Why focus solely on Turkey? Cain explained that the Hilton Foundation tries to “avoid situations where there is often the potential for a lack of accountability but felt, in this case, that it could not turn it’s back on the largest humanitarian crisis facing the world today.”
In the confusion surrounding a complex humanitarian emergency, it is often hard to track where the money is going and who is doing what. In deciding to support humanitarian efforts in Turkey,Cain believes that the Turkish government, through its Prime Ministry Disaster and Emergency Management Presidency (AFAD) was a key factor. AFAD has established  an impressive infrastructure  for coordinating all government and NGO responses .“
He was able to ascertain during his assessment mission to the country that AFAD is regarded by other donors on the ground as “transparent, accountable and professional,” which is particularly important in Turkey where the largest number of refugees are not located in camps but are living in cities. He also commended the foundation’s grantees for not only their willingness to work together and with the Turkish government but also for forging alliances with bi-lateral,multi-lateral and private sector donors. Cain feels under these conditions that the Hilton Foundation will be able to have some certainty that its disaster philanthropy will be effective.

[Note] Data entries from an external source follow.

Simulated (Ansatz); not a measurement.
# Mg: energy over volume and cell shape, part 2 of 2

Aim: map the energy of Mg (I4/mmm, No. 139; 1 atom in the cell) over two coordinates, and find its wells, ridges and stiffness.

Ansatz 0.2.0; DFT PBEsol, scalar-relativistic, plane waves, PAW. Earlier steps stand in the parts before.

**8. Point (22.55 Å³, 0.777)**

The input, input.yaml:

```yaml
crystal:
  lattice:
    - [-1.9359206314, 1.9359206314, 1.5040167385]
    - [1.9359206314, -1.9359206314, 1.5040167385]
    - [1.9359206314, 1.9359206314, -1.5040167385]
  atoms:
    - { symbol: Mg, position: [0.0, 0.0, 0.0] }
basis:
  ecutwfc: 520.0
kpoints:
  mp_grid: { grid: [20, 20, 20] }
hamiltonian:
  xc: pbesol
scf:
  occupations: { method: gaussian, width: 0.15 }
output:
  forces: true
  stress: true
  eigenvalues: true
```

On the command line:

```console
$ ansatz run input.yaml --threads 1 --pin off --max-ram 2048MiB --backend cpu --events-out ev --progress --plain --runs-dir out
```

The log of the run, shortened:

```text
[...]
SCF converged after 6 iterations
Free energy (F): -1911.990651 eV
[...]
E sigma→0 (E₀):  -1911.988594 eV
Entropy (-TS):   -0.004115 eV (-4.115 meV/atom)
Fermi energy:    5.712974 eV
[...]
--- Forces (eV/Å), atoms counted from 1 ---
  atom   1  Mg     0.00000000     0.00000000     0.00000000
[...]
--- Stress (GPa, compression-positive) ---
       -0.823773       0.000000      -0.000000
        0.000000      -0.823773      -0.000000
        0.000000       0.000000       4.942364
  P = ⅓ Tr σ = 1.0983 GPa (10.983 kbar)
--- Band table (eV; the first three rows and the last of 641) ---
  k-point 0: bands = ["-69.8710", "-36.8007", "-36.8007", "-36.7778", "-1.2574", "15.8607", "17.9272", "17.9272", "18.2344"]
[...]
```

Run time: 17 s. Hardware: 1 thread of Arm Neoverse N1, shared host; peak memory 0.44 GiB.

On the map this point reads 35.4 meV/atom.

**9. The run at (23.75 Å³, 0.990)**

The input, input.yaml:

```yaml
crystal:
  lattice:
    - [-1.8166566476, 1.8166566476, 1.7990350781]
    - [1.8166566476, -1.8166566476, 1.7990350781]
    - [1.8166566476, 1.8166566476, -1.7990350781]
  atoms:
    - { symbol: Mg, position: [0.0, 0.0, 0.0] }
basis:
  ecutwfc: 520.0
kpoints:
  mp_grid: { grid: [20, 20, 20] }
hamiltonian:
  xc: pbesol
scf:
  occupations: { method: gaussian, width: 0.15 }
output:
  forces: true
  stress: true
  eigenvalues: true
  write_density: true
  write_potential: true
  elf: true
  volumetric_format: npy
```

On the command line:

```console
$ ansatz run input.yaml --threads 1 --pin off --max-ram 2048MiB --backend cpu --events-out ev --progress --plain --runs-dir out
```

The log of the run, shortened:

What can we do to get more foundations involved in the Syrian crisis? A large philanthropic effort has been conspicuously absent. In my interview and his public statements, Cain says, “Our foundation believes that the humanitarian needs of the Syrian refugees cannot be ignored.  Highly vulnerable women, children and elderly are facing unspeakable suffering and cannot be abandoned—no matter how appalled we may all be by the conflict that has caused this crisis. The burden should  not be left to neighboring countries like Turkey to bear alone. We, therefore, hope others in philanthropy and the donor community will lend their support in addressing this almost unprecedented need”.
So, what can we learn from the Hilton Foundation’s Syrian grants?

  1. CLEARLY ARTICULATE YOUR GOALS AND PRIORITIES: Although it realized that time was of the essence, Hilton Foundation took the time to identify its goals. Hilton concluded it wanted to help the dire situation for Syrian refugees through strategic grants to organizations involved in Turkey. Too many grants are made to disasters without clearly articulated donor expectation and intent, which is challenging for both the funder and the grantee.
  2. TAKE THE NECESSARY TIME FOR RESEARCH: Hilton Foundation didn’t act immediately, but took the time it needed to do research on the issues involved, various programs and countries. It ended up identifying the precise country and organizations it believed could make the most impact toward the foundation’s goals. Once the foundation had a good idea what it wanted to support, staff spent time working with these two organizations to improve capabilities and shape a program that meets the foundation’s and the organizations’ objectives.
  3. GO DEEP: Once the Hilton Foundation conducted its due diligence and created a plan, it took action – and in a significant way with a seven-figure gift to be shared between two organizations. Too many foundations are paralyzed with the fear of the unknown and as a result sit on the sidelines. Or they pilot small projects to “play it safe” until they can determine whether they can be successful. As Cain notes: “Highly vulnerable women, children and elderly people are facing unspeakable suffering and cannot be abandoned.”